Jason Kelly, a manager at the Brigs restaurant in Wake Forest, was fishing early Wednesday morning with a friend at Carolina Beach when they came upon the seal.

The men got an early start after spending the night on the beach at Freeman Park at the northern tip of town. Kelly said he could hardly believe his eyes when the seal, also known as the “hooked-nose sea pig,” started rolling around in the shallow water then hauled itself up onto the sand.

With its short forelimbs, the seal awkwardly lugged its long body farther and farther away from the water, seemingly unafraid of the astonished fishermen.

“I’m thinking this is a once in a lifetime thing unless you’re at SeaWorld,” Kelly, 33, said Friday.

So Kelly did what he thought SeaWorld staff might do. He threw bait fish toward the visitor from the northern Atlantic.

Unbeknownst to Kelly, though, getting within 50 yards of the wild animal and feeding it is against the law.

“It’s adorable and looks cute and cuddly,” said Peggy Sloan, executive director of the nearby Fort Fisher Aquarium. “But in reality, it’s a wild animal. They’ve got huge teeth.”

Male gray seals can grow to 10 feet long and 880 pounds. The females stay slightly smaller, typically growing to 7 1/2 feet long and 550 pounds.

They consume between 4 percent and 6 percent of their body weight daily, munching on fish, crustaceans, squid, octopus and occasionally seabirds. They usually consume smaller fish underwater, but the seals might bring a bigger fish to the surface where it can be broken into smaller pieces with their forelimb claws and sharp teeth.

While it’s unusual for a gray seal to be this far south, it is not uncommon for a young male to test the waters and adventure far from his family.

The grand adventurer in the southern North Carolina waters does not appear to have anything wrong with him, observers say. His travels tend to take him near piers, where fish are plenty.
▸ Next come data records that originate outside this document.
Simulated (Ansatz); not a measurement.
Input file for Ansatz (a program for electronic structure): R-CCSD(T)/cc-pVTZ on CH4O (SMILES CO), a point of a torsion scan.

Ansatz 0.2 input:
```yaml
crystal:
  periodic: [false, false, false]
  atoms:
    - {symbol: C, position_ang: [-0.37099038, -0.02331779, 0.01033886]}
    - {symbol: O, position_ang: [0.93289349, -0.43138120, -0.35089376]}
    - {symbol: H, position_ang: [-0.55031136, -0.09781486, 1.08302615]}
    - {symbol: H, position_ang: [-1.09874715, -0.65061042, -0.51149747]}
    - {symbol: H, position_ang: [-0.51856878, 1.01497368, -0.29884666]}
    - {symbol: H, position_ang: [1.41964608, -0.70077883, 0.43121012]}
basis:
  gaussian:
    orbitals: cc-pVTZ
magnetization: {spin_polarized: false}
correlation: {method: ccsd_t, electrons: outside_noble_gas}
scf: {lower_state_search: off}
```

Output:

But as fascinating as this beach newcomer is, Sloan and others are worried about fending off the Memorial Day weekend crowds that might be drawn to the novelty. Crews are working to get fliers up and notice out to people who might not know to keep their distance.

“It’s going to be a tough time to be a seal,” Sloan said.

Kelly, the Wake County man who had no idea that such rules existed, took several photos and videos with his phone so he could show his 10-year-old and 11-year-old daughters.

“To see this on the coast of North Carolina is a once-in-a-lifetime experience,” Kelly said.